Sub jobs may also be spawned in detached mode, meaning that the parent/spawning job will not wait for their completion but would simply “fire and forget” these jobs. Example:

- name: a task that starts a detached job
subjob:
name: my sub job
detached: true
tasks:
- name: hello sub task
image: ubuntu:mantic
run: echo some work

Mounts are often used to share state between the task and its pre and post tasks (see Pre/Post tasks) but can also be used to access persistent data on the host.

When using the default Docker runtime there are three types of mounts available:

  • volume - a Docker volume based mount. Volumes are removed at the termination of the task.
- name: convert the first 5 seconds of a video
image: jrottenberg/ffmpeg:3.4-alpine
mounts:
- type: volume
target: /tmp
pre:
- name: download the remote file
image: alpine:3.18.3
run: wget http://example.com/my_video.mov
run: ffmpeg -i /tmp/my_video.mov -t 5 /tmp/output.mp4
  • bind - used to mount a host path to a container path.
- name: convert the first 5 seconds of a video
image: jrottenberg/ffmpeg:3.4-alpine
mounts:
- type: bind
target: /mnt/videos
source: /host/path
run: ffmpeg -i /mnt/videos/my_video.mov -t 5 /mnt/videos/output.mp4
  • tmpfs - a tmpfs mount is temporary, and only persisted in the host memory. When the container stops, the tmpfs mount is removed, and files written there won’t be persisted.

Worker nodes are stateless by design. Which means that no state is left on the worker node after a task terminates. Moreover tasks can execute on any of the available worker so there’s no guarantee that a task that is scheduled to execute will execute on the same node that the task just prior to it executed.

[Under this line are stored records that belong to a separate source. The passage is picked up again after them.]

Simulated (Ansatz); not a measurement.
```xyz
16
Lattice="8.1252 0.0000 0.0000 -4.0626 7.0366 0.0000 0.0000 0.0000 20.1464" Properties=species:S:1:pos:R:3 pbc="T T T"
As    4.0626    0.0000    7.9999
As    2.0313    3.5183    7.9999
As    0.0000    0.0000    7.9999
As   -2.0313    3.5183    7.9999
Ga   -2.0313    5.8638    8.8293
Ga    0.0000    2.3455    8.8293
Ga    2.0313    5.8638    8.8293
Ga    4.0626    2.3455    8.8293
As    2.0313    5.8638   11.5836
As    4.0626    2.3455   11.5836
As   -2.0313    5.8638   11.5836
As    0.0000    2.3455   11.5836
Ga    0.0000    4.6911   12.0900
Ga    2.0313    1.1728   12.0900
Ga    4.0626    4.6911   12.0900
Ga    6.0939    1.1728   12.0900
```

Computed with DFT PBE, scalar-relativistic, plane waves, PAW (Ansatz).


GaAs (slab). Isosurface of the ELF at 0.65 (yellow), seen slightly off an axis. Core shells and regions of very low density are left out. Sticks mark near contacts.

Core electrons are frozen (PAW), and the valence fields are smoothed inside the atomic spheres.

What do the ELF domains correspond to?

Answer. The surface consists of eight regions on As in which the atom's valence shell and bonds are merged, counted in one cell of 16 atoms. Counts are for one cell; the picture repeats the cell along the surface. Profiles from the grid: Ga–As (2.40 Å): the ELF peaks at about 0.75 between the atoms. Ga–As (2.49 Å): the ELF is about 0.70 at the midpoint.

However, it is sometimes desireable to execute a task - potentially even using a different image - before or after a task executes and share the state of that execution with the “main” task we want to execute. This is where pre and post tasks come in.

Each task can define a set of tasks that will be executed prior to its execution, and after its execution.

The pre and post tasks always execute on the same worker node which will execute the task itself and are considered to be an atomic part of the task. That is, a failure in any of the pre/post tasks is considered a failure of the entire task.

Additionally, any mounts and/or networks defined on the primary task are also accessible to the pre and post tasks.

Example:

- name: convert the first 5 seconds of a video
image: jrottenberg/ffmpeg:3.4-alpine
mounts:
- type: volume
target: /tmp
pre:
- name: download the remote file
image: alpine:3.18.3
run: |
wget \
http://example.com/my_video.mov \
-O /tmp/my_video.mov
post:
- name: upload the converted file
image: alpine:3.18.3
run: |
wget \
--post-file=/tmp/output.mp4 \
https://devnull-as-a-service.com/dev/null
run: |
ffmpeg -i /tmp/my_video.mov -t 5 /tmp/output.mp4

Tasks can be retried on failure using the retry property. This property allows you to specify the number of retry attempts, the initial delay before the first retry, and an optional scaling factor to increase the delay between subsequent retries.

Example:

retry:
limit: 5 # will retry up to 5 times
initialDelay: 5s # optional: default 1s (max: 5m)
scalingFactor: # optional: default 2 (max: 10)

To increase the priority of a task in its queue, use the priority property.

Acceptable values are between 0 (no priority) and 9 (highest priority).

name: my job
tasks:
- name: my first task
image: alpine:3.18.3
priority: 1
run: sleep 3

You can also set the default priority for all tasks at the job level:

name: my job
defaults:
priority: 1
tasks:
- name: my first task
image: alpine:3.18.3
run: sleep 3

By default, a task has no resource constraints and can use as much of a given resource as the host’s kernel scheduler allows.

For more fine-grained control, default limits can be overridden at an individual task level:

- name: some task
image: alpine:3.18.3
limits:
cpus: .5
memory: 10m
run: |
echo "do some work"

Tasks can specify a maximum time of execution using the timeout property.

- name: some task
image: alpine:3.18.3
# this task will automatically fail
# after 5 seconds if not completed
timeout: 5s
run: |
sleep 30

When using the default Docker runtime, you can use the gpus property to access the host’s GPU resources.

This property maps to Docker’s --gpus flag.

- name: some task
image: alpine:3.18.3
gpus: all
run: |
echo "do some gpu based work"

Tasks may specify an arbitrary list of metadata tags.

- name: some task
image: alpine:3.18.3
tags:
- some-tag
- another-tag
run: |
echo "do some work"

You can use the workdir property to set the task’s default working directory.

- name: some task
image: alpine:3.18.3
workdir: /workspace
run: |
echo "do some work"